New Work Accepted

I got word today that my second in the Mickey Rangel detective series, tentatively titled The Lemon Tree Caper. This is very cool news. I had a ton of fun writing this one, getting Mickey on the case for a second time. Now to get to work on the next.

Also, with Arte Publico Press/Pinata Books: another collection of stories accepted, likely to be called Devil's Dance: Stories from Beyond. The stories are more contemporary takes on Mexican American cucuy legends: la llorona, la mano pachona, the devil at the dance, and the like. Hopefully this one will also come in a bilingual edition. More meant for middle and high school readers than something like Xavier Garza's Creepy Creatures and his more recent Kid Cyclone books, which I'd say are more for older elementary and middle school readers. But it'll be cool to be in the same space as him.

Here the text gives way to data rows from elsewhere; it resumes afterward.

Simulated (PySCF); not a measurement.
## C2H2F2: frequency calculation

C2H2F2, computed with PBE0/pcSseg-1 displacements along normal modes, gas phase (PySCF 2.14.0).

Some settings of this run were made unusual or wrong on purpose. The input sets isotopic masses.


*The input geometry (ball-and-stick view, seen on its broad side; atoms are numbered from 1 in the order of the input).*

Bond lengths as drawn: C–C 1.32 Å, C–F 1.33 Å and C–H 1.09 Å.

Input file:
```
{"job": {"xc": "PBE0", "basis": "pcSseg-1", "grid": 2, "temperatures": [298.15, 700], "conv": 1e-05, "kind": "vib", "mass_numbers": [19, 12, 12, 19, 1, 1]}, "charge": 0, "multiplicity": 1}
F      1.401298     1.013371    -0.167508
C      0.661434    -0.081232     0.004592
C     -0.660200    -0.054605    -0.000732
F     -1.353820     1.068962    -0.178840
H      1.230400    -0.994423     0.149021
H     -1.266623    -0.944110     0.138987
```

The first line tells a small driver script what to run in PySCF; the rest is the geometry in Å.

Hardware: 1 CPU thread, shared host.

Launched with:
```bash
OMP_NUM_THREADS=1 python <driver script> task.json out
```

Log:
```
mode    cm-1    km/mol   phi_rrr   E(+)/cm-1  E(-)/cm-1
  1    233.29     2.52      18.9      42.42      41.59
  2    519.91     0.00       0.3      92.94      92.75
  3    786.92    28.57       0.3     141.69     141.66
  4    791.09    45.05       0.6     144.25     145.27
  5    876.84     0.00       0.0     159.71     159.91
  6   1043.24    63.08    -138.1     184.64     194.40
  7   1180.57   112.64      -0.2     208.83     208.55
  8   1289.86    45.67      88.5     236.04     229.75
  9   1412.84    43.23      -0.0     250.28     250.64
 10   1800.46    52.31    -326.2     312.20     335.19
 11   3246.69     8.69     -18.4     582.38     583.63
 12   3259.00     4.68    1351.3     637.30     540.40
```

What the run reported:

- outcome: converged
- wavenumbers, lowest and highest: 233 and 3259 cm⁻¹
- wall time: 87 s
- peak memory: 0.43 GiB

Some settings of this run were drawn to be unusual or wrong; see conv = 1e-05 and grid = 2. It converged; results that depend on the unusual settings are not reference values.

I have gotten started on my next book or story, like I posted before. It's very stream of consciousness for now, but it most likely not stay that way. I was on the plane back and took the couple pages I'd hand-written the day before and added another six or seven hand-written pages. I'm excited about it. More later.

NCTE/ALAN 2010 Orlando

I shouldn't complain because ultimately the venue was easy to maneuver, if you can get over the idea of wanting to walk from where I'm staying (the Yacht Club) to where much of the action is taking place (the Coronado). I mean, the shuttle service was pretty good and always on time. Kudos to those drivers and organizers. But man, the weather was, for the most part, awesome and would that there would've been more forethought on keeping the show as green as could be. At times, I was one of two people on the buses traveling back and forth. TV stunk, for the most part, and it was kind of funny to walk into my room and see a Mickey head on one of the beds fashioned out of hand and face towels.

I'll tell you what: it was great seeing Chris Crowe again, Matt de la Pena, Dana Reinhardt, Janet Wong, Wendy Lamb, Adrienne Waintraub (as always, too cool for school!), Bill Broz (a very awesome co-presenter), Lyn Miller-Lachman, Steve Schneider, Lee Byrd, Benjamin Alire, and the list goes on and on and on. Cool meeting Amy (A.S.) King. Teri Lesesne. Kenan Metzger. James Blasingame. Walter, the Giant Heart. The folks at National Geographic School Publishing: Andy, Tamara, Ellen, and the crew. Marina Tristan at Arte Publico. More later as my memory refreshes.

Got lots of reading done, started on a new story (long or short? don't know--it hasn't defined itself yet in that regard). Had a novel pretty much rejected, but it serves as the impetus to get back to work on it, or on something else.

ALAN was great. I got to sit in on several of the sessions and a couple of the break-outs. Would love to be invited back. I think one of the highlights for me was being on a panel titled "It's a Guy Thing," moderated by Kenan Metzger. The other panelists included Martin Chatterton (a very hip British dude), Brent Crawford, Tom Angleberger, and Derrick Barnes. Tom was hilarious! Especially when he introduced the Shipless Pirates in his latest book. But Derrick was, to me, the highlight. He spook about a man's responsibility for his family and his community. And then on the plane back I got to read his latest novel, We Could Be Brothers, in which he writes about two boys, each from opposite ends of the social economic stratus, but they got each other's back, even through the toughest of situations. It's a must read.


Pluma Fronteriza Interview

Check out my new interview about A Good Long Way with Pluma Fronteriza's Raymundo Rojas:


And Kirkus, Booklist, Teri Lesesne, and ForeWord have all said very cool things about the novel. It's due out sometime soon. No specific date, but I understand it's at the printer's as I type this up. Technical issues kept it from coming out at the end of October.